2017-10-23

Out-of-sample prediction for linear model with missing data

This blog post is inspired by a user question on Discourse.

The ability to predict new data from old observations has long been considered as one of the golden rules of evaluating science and scientific theory. And in Bayesian modelling, this idea is especially natural: not only it maps new inputs into new outputs the same way as a deterministic model, it does so probabilistically, meaning that you also get the uncertainty of each prediction.
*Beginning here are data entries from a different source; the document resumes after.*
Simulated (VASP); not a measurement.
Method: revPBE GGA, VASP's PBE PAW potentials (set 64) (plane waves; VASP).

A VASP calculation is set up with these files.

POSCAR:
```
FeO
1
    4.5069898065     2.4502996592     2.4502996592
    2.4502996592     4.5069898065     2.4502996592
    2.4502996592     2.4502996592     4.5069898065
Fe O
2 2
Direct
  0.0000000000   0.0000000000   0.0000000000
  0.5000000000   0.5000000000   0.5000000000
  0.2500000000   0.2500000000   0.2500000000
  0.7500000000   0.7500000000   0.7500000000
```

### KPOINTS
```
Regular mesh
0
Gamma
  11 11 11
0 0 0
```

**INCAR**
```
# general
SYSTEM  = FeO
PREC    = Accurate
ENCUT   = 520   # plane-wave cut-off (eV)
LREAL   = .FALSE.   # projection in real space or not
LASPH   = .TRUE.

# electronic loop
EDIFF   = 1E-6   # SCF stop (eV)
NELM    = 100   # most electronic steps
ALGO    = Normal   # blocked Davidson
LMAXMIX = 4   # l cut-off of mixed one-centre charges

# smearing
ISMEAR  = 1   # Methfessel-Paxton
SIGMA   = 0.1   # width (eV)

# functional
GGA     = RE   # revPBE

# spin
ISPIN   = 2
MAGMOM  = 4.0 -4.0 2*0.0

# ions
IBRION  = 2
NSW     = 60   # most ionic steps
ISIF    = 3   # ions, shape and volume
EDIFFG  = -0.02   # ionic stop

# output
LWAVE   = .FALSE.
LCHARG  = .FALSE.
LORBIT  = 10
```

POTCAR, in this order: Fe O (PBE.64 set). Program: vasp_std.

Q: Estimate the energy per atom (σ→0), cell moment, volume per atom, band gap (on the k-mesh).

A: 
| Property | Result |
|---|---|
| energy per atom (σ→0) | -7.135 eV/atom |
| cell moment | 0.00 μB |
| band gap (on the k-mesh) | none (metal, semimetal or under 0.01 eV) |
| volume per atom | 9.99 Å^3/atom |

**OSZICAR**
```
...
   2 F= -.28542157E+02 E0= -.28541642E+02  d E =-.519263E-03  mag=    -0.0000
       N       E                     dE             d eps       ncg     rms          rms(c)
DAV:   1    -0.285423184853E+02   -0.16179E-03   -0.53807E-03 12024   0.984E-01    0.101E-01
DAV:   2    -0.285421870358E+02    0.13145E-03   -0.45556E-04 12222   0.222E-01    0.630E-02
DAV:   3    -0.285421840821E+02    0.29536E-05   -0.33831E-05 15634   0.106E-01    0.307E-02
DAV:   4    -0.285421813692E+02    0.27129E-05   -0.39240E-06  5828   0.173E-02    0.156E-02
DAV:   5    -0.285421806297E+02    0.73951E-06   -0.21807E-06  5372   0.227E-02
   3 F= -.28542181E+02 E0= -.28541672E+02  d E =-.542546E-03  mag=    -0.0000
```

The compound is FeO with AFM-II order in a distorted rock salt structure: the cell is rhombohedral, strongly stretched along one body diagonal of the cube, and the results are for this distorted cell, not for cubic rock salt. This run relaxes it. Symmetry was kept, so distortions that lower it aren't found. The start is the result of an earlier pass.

Consider a linear regression problem: the data could be represented as a tuple ($X$, $y$) and we want to find the linear relationship which maps $X\to y$. $X$ is usually referred to as predictors, represented as a matrix (say k * n) so that it is easier to work with using linear algebra. In a setting where we have no missing data, we can write down the linear model as something like this (with weakly informative prior, and the intercept coded in $X$):

$$ \begin{align*} \sigma \sim \textrm{HalfCauchy}(0, 2.5) \\ \beta \sim \textrm{Normal}(0, 10) \\ \textrm{y} \sim \textrm{Normal}(\textrm{X}*\beta, \sigma) \end{align*} $$

A subtle point here to note here is that values in $X$ are usually considered as given, something trivial to measure, or has little noise (even noiseless). It could be true in some context: for example, $X$ is a dummy-code parameterization of different experimental groups. In general, if $X$ contains continuous measures, it is silly to assume this measurement is noiseless. In psychology, a continous predictor is usually referred to as covariates, which could be analysed with ANCOVA etc. Measurement error in $X$ is difficult to deal with using frequentistic statistics - the uncertainty in covariates just propagate to $y$ (e.g., see propagation of uncertainty in wikipedia). However, in Bayesian Statistics, this is quite natural to model the uncertainty in covariates by considering the observed covariates in $X$ as some noisy realization of some true latent variables/process:

$$ \begin{align*} \sigma \sim \textrm{HalfCauchy}(0, 2.5) \\ \beta \sim \textrm{Normal}(0, 10) \\ \textrm{X_latent} \sim \textrm{Normal}(0, 10) \\ \textrm{X} \sim \textrm{Normal}(\textrm{X_latent}, 1) \\ \textrm{y} \sim \textrm{Normal}(\textrm{X_latent}*\beta, \sigma) \end{align*} $$

The latter was also shown to be a natural solution for missing data. Here I first generate the data ($X$, $y$), and mask some value in the design matrix $X$ to indicates missing information. $X$ follows a Normal distribution with Xmu=[0, 2], and the missing values are masked using a numpy masked_array.

np.random.seed(42)
n0 = 200
# generate data with missing values
Xmu_ = np.array([0, 2])
x_train = np.random.randn(n0, 2) + Xmu_
beta_ = np.array([-.5, .25])
alpha_ = 3
sd_ = .1
y_train = alpha_ + sd_ * np.random.randn(n0) + np.dot(x_train, beta_.T)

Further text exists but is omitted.